8 Great Irish Beers That Aren't Stouts
Like the local American Legion Hall that slaps a shamrock on the door and considers itself "Irish" for the day, equating stout with St. Patrick's Day misses the mark a little bit. We've said it before and we'll say it again: There is no "official beer of St. Patrick's Day." It's a religious holiday that has no more traditional ties to beer than Hanukkah or Halloween do.
Even if St. Patrick's Day did have an official beer, Guinness wouldn't be it these days. As much as beer drinkers may love what the nitrogenated dry stout has done for Irish-style pubs and low-alcohol drinking sessions, it makes up less than 1% of the U.S. beer market and is less than a third of the beer drunk in Ireland. Ask folks at a pub in Galway what they'll have and nearly two times out of three they'll answer with Anheuser-Busch InBev's (BUD) Budweiser, Stella Artois, Carlsberg, Heineken or some other light lager.

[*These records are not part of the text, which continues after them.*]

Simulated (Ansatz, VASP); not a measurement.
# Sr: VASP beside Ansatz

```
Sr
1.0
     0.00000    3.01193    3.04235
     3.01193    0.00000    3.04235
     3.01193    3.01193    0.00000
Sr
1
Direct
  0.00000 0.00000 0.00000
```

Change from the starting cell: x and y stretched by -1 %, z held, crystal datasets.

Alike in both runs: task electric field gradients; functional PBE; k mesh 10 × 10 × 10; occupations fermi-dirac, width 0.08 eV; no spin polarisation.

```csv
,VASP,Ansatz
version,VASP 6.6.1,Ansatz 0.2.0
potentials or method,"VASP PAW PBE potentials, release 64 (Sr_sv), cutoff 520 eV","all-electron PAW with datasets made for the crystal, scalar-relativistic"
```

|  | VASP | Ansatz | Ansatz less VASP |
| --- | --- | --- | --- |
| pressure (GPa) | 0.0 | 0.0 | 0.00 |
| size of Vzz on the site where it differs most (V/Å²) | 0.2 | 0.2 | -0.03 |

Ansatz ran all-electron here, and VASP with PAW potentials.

Also, while we're very sure Guinness stout is Irish, we're not so sure it's actually stout . Arthur Guinness' original recipe for Guinness Stout was originally his Extra Superior Porter. True porters didn't return until the initial American craft beer boom of the late 1980s and early 1990s. To this day, judges at beer competitions insist stouts are darker, use roasted barley and use less water than porters. Unfortunately, even brewers and beer experts don't believe there's much separating porters and stouts beyond what a brewer decides to call them.
It helps to keep making a low-alcohol product that won't have you stumbling out the door after long sessions at the pub. But at the very least, it should have something in its makeup, character or even heritage that would make it at home in an Irish pub. To make sure Ireland's brewing heritage isn't shortchanged and to give pubgoers an alternative to a plastic cup of hastily poured stout this St. Patrick's Day, we've come up with eight beers that are every bit as Irish as Guinness, but aren't just yet another frothy pint of stout:
8. O'Hara's Irish Wheat
"Wait, isn't wheat beer Belgian?" Stick a County Cork in it and hear us out. This particular wheat, sometimes known as Curim Gold, has Irish Celtic roots and spurns the citrus and coriander flavor of typical witbiers for a more Teutonic blend of plum, peach and banana. At a scant 4.3% alcohol by volume, it's just as mild as stout while more refreshing and less roasty and bitter.